Hello,
I aligned paired-end files with BWA. BWA's sam file contain all reads, whether they hit the reference or not. With the following command I filtered only reads which hit the reference.
$ bwa sampe <reference.fasta> F3.sai F5.sai F3.fastq F5.fastq | \
awk '{if (substr($1,1,1)=="@") {print $0} else {if ($3!="*") {print $0}}}' > aln_hit_only.sam
Now, I am confused what mapped reads and unmapped reads mean, because of running
$ samtools idxstats aln_hit_only.bam
which give me the number for both mapped and unmapped reads numbers. I would expect that unmapped reads are reads which do not hit the reference.
What is the difference between mapped and unmapped reads?
Thank you in advance.
More efficient:
samtools view -c -F0x4 aln_complete.sam
Does it work with sam files? I think only with bam. But you're right. It's more efficient. One more comment here! For the mapped reads one should unique the reads mapped to multiple loci, otherwise the sum of mapped and unmapped might be greater than the number of all: "samtools view -S -F0x4 aln_complete.sam | cut -f1 | sort | uniq | wc -l"
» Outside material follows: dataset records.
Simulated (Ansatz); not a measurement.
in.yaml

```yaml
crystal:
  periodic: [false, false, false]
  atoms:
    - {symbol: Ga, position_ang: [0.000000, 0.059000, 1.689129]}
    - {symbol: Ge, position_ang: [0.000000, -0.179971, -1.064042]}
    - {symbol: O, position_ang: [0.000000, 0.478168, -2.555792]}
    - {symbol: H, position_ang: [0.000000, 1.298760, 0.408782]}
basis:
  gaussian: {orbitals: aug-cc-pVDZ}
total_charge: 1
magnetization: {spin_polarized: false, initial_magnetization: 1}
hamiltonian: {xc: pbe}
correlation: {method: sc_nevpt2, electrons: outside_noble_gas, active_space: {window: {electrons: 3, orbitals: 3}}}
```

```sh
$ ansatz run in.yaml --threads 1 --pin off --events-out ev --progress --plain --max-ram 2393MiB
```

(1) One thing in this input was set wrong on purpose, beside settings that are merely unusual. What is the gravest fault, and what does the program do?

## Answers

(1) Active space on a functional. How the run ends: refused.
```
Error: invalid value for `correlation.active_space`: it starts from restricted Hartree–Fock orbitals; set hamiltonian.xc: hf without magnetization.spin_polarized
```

More efficient? If you have already indexed the bam file, idxstats is far far more efficient. view has to scan through every read.
In answer to the original question: idxstats outputs "chorm chrom_size mapped_reads unmapped_reads". Unmapped reads who have a mate mapped are assigned to the same chrom. Unmapped reads with no mate or an unmapped mate are assigned to chrom "*"